“For our struggle is not against flesh and blood, but against the rulers, against the powers, against the world forces of this darkness, against the spiritual forces of wickedness in the heavenly places.”Ephesians 6:12 NASB
How many times have you used this scripture to remind yourself of what is truly going on behind the scenes? I have used it many times; yet I don’t think I truly had a definite core value regarding it. Remember I have talked about core values, how they line up with your actions and how your actions don’t always line up with your words; you can read more in these articles: Simon of Cyrene and Core values and Grace. I believe we have all had AHA! moments with God. This is when we see God clearer and where true repentance happens in that moment; when we see things the way God sees them.
I had started this blog stating I would share openly what is happening with me, an open life journal. There are times this is fun and at times it isn’t. Yet, I choose to live from the inside out in honesty. Why a public forum???….maybe it will help someone else.

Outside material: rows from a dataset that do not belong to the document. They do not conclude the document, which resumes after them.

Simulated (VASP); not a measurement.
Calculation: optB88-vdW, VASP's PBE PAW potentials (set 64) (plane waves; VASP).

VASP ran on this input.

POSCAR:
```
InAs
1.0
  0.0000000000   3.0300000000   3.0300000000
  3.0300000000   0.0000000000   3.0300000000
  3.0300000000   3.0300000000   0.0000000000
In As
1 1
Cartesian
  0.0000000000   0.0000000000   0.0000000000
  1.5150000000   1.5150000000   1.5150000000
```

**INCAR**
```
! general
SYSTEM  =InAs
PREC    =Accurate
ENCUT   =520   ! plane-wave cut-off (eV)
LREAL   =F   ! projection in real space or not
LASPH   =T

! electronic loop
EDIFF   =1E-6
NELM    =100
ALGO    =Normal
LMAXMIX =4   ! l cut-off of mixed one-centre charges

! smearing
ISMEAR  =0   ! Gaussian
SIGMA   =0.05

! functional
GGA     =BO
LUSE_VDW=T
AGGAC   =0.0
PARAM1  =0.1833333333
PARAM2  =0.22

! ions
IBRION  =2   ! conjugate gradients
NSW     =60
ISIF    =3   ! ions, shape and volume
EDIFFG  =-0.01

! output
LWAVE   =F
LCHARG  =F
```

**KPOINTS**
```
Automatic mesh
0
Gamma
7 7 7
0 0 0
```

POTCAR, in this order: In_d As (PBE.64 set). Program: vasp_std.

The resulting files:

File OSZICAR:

I had been talking to my husband, Bryan, over a month ago. There had been a situation that had happened and I was angry at the injustice in it and the history that I have seen and heard about regarding these same people. I looked at Bryan and I said, “I hate them, no don’t look at me like that, I hate them!” Now my husband and I have been married for nineteen years and thankfully he knows when to let me just say what is in my heart and let the Lord deal with me, haha!! I went on, “My mom told me not to say I hate someone, I can say I dislike them but not hate. But Bryan, I hate them.” Later as scripture flooded my heart like: hate in the heart is just like murder and you aren’t walking in the light because you hate it would have been easy to be overcome by self hatred and failure like I had in the past. But see I know the trick of the enemy, he loves to use scripture to always tell me I can’t measure up. So, I agree with him in the truth that I can’t live up to the law, ever. But I know Someone who has….and that is Jesus!! In that moment I am so thankful, grateful for all that Jesus did for me and the whole world and in that thankfulness something always happens for me but first I had to be open and honest with what was going on inside of me. If we start at the wrong starting point with God and see Him as a judge of our actions and not realizing all of God’s wraith has been taken on His own Son then we are fearful and can’t approach God with what is going on inside….and we begin to pretend that all is well (saying no, no I am in control of my emotions I don’t feel that way) and all we are doing is painting the outside as good and not dealing with the inside and we know God is more interested with our inside. We must acknowledge the truth of what is going on inside of us. Jesus took the law all the way to our hearts, trying to show us we can not ever perform this, but He could fulfill the law for us.
So, what do I do with this??? This very real feeling of hate in my heart?? These were real things that someone has done, is doing and may continue to do until God gets ahold of them. I think it was about a week later when God spoke to my heart and this is what He said:
Darlene, you don’t hate the person you hate their actions. It is the action not the person you hate. This is what it means when Paul was explaining to the Ephesians that the fight is not against flesh and blood but the powers and principalities of darkness. It is okay to hate wicked “acts” but you really don’t hate the person because the person has been made in My image and you walk in Me, in the Light, it isn’t who you are. What you are railing against are the powers and principalities of darkness.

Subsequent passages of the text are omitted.